Chemical Weapons Almost Certainly Killed Jewish Refugees The U.S. Could Have Taken In

White House press secretary Sean Spicer on Tuesday suggested that as bad as Adolf Hitler was, at least he never used chemical weapons, unlike Syrian President Bashar Assad. It was a strange and unfortunate comparison, not least because a) Hitler definitely did use chemical weapons in the Nazis’ notorious gas chambers, and b) some number of Jewish refugees almost certainly died in those chambers during World War II after being turned away by the United States ― much the same way the U.S. is turning its back on Syrian refugees today.
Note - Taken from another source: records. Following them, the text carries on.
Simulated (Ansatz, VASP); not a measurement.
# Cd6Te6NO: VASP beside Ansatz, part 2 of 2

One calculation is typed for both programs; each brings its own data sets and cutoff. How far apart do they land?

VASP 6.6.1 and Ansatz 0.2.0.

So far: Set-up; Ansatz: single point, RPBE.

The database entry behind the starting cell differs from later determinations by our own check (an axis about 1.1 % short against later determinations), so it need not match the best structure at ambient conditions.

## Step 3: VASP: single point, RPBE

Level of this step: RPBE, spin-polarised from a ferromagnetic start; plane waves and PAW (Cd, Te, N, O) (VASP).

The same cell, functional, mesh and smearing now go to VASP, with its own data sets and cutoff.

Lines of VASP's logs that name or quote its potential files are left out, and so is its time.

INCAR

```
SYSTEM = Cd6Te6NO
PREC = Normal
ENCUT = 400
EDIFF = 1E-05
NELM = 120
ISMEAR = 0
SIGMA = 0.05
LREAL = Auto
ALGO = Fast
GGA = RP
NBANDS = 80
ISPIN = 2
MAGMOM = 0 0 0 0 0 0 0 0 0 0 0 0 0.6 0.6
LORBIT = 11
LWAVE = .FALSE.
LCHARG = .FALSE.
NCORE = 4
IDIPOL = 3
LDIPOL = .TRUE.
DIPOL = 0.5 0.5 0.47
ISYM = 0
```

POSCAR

“You had someone as despicable as Hitler who didn’t even sink to using chemical weapons,” Spicer said Tuesday during the White House daily press briefing, while discussing yet another chemical attack on Syrian civilians last week. That attack killed almost 100 people and injured 400.

The German dictator did, in fact, use gas chambers to exterminate millions of Jews and other people during the Holocaust. Thousands of them might have found refuge in the United States, had President Franklin Roosevelt’s administration not deemed them a threat to national security.

In 1939, almost 1,000 refugees, nearly all of them Jewish, were literally denied entry to the U.S. when they approached Miami aboard a German ship called the St. Louis. More than 200 of them later died in the Holocaust. Meanwhile, a bill that would have allowed the U.S. to take in 20,000 Jewish refugee children never made it through Congress. It wasn’t until after the Holocaust ended that the U.S. started to view the assistance of Jewish refugees as a moral obligation.

The decision to shoo away Jewish and Syrian refugees alike stems from the “America first” mentality. It was a slogan drummed up to oppose U.S. entry to World War II, created by the leading anti-Semites of the time. President Donald Trump’s electoral campaign revived it, using it to summarize his aim of putting the interests of Americans before those of anyone else.

Jewish refugees aboard the St. Louis attempt to communicate with friends and relatives in Cuba, who were permitted to approach the docked vessel in small boats. The passengers were not allowed to disembark.
Universal Images Group via Getty Images
Jewish refugees aboard the St. Louis attempt to communicate with friends and relatives in Cuba, who were permitted to approach the docked vessel in small boats. The passengers were not allowed to disembark.

Trump has perpetuated poisonous rhetoric about Syrian refugees ― the very people whose plight he said just last week moved him to strike a Syrian air base.

After calling for a Muslim ban during his campaign, Trump and his administration have twice attempted to prevent Syrian refugees from seeking safe haven in the United States. Both travel bans have been partially overturned in federal court, and refugee resettlement has resumed, at least for the moment.

But thousands who are still in danger may have to wait months or years before the U.S. accepts their applications.

The United States has historically been the No. 1 resettlement country in the world. But legal resettlement accounts for only a tiny fraction of the total number of refugees worldwide, which is higher than it’s been at any time since World War II. About 65 million people are displaced today, 21 million of whom are refugees living in foreign countries, according to the United Nations.